Friday, 17 May 2013
Public sector pensions cut by a third
Nurses, teachers and other public sector staff will see a reduction of a third in the value of their pensions as a result of the Coalition's reforms, according to the Pensions Policy Institute.
Four million workers in the NHS, teaching, local government and civil service are in schemes which promise many of them a pension based on salary when leaving, or final salary.
But in future the pensions will be based on average salaries, members will have to contribute more and the retirement date will be aligned with the State Pension Age.
Typically the pensions are worth an extra 23 per cent on top of pay, according to the Institute, which is an independent research body.
That benefit will be cut to 15 per cent as a result of the reforms, though anyone anyone already retired or retiring within the next nine years won't be affected.
The findings don't mean that actual pension payments will be cut by a third. It's the combined effect of some pensions being lower, of people receiving them for a shorter period and of having to pay in more while working.

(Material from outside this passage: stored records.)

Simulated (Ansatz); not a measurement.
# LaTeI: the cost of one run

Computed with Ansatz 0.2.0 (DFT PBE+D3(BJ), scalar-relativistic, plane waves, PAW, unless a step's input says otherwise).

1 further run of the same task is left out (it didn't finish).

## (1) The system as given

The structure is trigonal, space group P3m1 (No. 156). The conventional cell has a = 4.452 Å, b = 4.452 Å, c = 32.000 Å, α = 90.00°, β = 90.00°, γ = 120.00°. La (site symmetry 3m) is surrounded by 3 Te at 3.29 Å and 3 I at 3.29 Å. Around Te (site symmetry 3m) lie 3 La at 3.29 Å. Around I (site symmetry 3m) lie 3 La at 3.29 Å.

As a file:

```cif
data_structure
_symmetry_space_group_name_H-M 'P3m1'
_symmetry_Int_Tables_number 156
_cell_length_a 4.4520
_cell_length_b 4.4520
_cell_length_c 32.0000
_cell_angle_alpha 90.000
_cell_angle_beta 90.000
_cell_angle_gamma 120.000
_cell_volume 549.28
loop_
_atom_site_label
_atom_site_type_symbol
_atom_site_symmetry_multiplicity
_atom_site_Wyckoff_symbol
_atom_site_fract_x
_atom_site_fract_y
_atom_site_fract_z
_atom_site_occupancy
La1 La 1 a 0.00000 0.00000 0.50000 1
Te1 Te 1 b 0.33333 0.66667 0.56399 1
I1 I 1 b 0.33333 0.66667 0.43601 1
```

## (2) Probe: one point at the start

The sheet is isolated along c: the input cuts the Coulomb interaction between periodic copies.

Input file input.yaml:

The Institute also forecasts that the long term cost of public sector pensions will fall as a percentage of the economy as a result of the reforms, from 1.1 per cent to 0.8%.
There has been heated debate about public sector pension schemes, because most private sector workers have to make do with much less generous provision.
Public sector workers have already seen annual increases in their pensions restricted to a lower rate of inflation, the CPI.